He was a business partner with a former Donald Trump campaign manager. He’s a wealthy Russian oligarch who made billions in natural gas—possibly with help from President Vladimir Putin—and he was also tied to Ukraine’s Russia-friendly former President Viktor Yanukovych.

It’s also possible he might be a missing link to Trump and his campaign and administration’s alleged ties to Russia. It doesn't end there: He may be headed to the United States to face racketeering charges.

His name is Dmitry Firtash and an Austrian appeals court ruled Tuesday that he could be extradited to the U.S., overturning a lower court’s ruling and flipping his fate over to Austria’s Ministry of Justice, Bloomberg reported.

“It wasn’t for us to judge whether Mr. Firtash was guilty, but only whether the extradition is allowed,” Judge Leo Levnaic-Iwanski said. “This decision only means that another country will make a decision whether he is guilty.”

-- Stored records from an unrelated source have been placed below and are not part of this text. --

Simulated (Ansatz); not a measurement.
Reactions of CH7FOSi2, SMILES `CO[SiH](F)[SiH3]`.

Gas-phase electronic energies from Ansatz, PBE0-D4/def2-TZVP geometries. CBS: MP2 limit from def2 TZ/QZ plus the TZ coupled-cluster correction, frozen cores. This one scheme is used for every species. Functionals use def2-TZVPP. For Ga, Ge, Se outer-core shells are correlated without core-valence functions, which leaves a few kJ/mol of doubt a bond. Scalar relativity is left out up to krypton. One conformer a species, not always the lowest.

Firtash, 51, was originally detained by Austrian officials on an arrest warrant for money laundering charges in Spain, according to Financial Times, and it will be up to the justice ministry to decide between the U.S. and Spain. There were also reports that Firtash reacted to the judge's verdict in "silent horror."

Firtash was arrested in Vienna in March 2014—shortly after Yanukovych was ousted from power by protesters—posted a $174 million bail and has remained in Austria ever since to await its courts’ ruling on his fate.

In April 2014, the Justice Department handed down six indictments, including one against the Ukrainian foreign national that alleged a conspiracy was undertaken to pay $18.5 million in bribes to Indian government officials to mine titanium along the country’s eastern coast. If it had been successful, the mine could have resulted in $500 million in sales of titanium products, including some sales to Chicago-based Boeing.

The charges in Spain stem from allegations of money laundering in Catalonia, where he possibly funneled more than $10.5 million through companies based in Cyprus and the Virgin Islands with two other unnamed men, according to FT.

What does this have to do with Trump, Putin and all the alleged ties to Russia? Well, Firtash was a former business partner of Paul Manafort, who served as chairman for Trump’s campaign last year and was also a political consultant in Ukraine while helping get Yanukovych elected. The New York Times reported in August that secret ledgers showed Manafort was paid $12.7 million from Yanukovych’s political party between 2007 and 2012. Manafort left the Trump campaign, however, the payments have not been confirmed.

And last week, anonymous sources with information regarding the U.S. intelligence community’s investigation into the Trump campaign’s “repeated” contact with Russian intelligence officials last year also included Manafort’s calls with the Russians, the Times reported.

In a far-reaching and extensive report on Firtash’s fate and possible links to Trump and Putin, Bloomberg last week detailed Manafort’s ties to Firtash. Former Ukraine Prime Minister Yulia Tymoshenko alleged in a lawsuit filed in a U.S. court in 2011 that the hotel and shopping mall Manafort and Firtash had planned to build in midtown Manhattan was nothing more than a means to launder money.